The 60-credit studio-based and research-oriented curriculum challenges students to analyze the relationship between human behavior and perception of the interior. Courses investigate materials and their environmental impact, fabrication and manufacturing processes, building systems and operational energy consumption, drawing and digital representation, and the history and theory of interior design. During the second year, students develop a thesis project, written thesis book, and exhibition. This program is accredited by the National Association of Schools of Art and Design.
Using New York City as an urban laboratory, the curriculum draws on Parsons’ long-standing connections to design firms, manufacturers, galleries, and museums. Students supplement core classes with electives offered throughout Parsons and the rest of The New School in fields such as design and technology, anthropology, psychology, and environmental and urban studies.
You can request more information here: http://www.newschool.edu/m/parsons-constructed?utm_source=find_a_masters&utm_medium=hyperlink_listing&utm_campaign=pm_parsons_grad&utm_term=constructed_environments
Design projects form the core learning and teaching element of the programme. Projects are a mix of both set and self-generated. They will vary in duration and format. In the first term of years one and two of the course, students will work together as mixed vertical groups to enhance peer-to-peer learning. In the second and third terms of the course students work in year specific groups but with timetabled reviews of each others work at key points in their respective curriculum. In the second half of term one, second year students work independently as their final year thesis project is developed. It is expected that individual students will pursue projects of a particular personal interest in relation to their Interior Design studio ‘provocation’.
Design projects will always be concerned with issues in and around the design of interior environments, exploring issues such as proximities, inhabitation and the construction of a range of spatial identities. The context for design projects will vary, but will often include existing buildings, urban spaces, the analysis of site and human occupation and inhabitation, material and spatial identity and so on. Where applicable live briefs will be included in the curriculum where students work with commercial or industry partners. In some cases design projects will take the form of competitions that may be set within the programme or by organisations outside of the College.

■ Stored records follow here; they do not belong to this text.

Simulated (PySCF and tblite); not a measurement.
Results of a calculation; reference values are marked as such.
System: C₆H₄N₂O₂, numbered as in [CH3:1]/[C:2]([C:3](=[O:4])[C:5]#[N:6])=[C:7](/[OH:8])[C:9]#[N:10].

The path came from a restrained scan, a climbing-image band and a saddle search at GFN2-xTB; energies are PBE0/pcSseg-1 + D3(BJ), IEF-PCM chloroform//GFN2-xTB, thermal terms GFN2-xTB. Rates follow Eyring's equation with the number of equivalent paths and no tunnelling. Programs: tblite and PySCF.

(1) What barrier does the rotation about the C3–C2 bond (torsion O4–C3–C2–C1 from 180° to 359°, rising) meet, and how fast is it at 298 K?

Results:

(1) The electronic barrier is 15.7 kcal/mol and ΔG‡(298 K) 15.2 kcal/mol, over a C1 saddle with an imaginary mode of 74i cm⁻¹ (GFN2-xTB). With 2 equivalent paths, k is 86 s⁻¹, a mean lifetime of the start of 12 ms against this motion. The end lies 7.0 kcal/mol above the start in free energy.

The second year of the programme is organised around a number of Interior Design Platforms (IDPs). Their number will depend upon the number of students on the programme at any given time. Each platform will begin around the middle of term one and be based around emergent or current issues in the subject of Interiors and in other built environment/design led contexts. The tutors who run them will position the content of the studios. The studios will be configured in order to respond to a particular overall provocation and location, a site and context that will be set by the Head of Programme and the teaching team.
The programme employs a variety of different learning and teaching methods to help you achieve your individual aims and objectives, as well as those of the programme.
In addition to the core Interior Design programme content all students at the RCA undertake the Critical & Historical Studies component independently of their studio work. This work culminates in the submission of the dissertation, a 6,000 – 10,000 word essay, at the start of the second year.
This course is aimed at graduates from a wide range of design-related backgrounds.
Interdisciplinary research and practice is promoted throughout the course, and creative collaborations are developed between designers, fine artists, architects and thinkers wanting to follow an advanced course in interior design.
Students share spacious top-lit studios and have their own individual working spaces. There are also dedicated computer suites as well as photographic and workshop facilities.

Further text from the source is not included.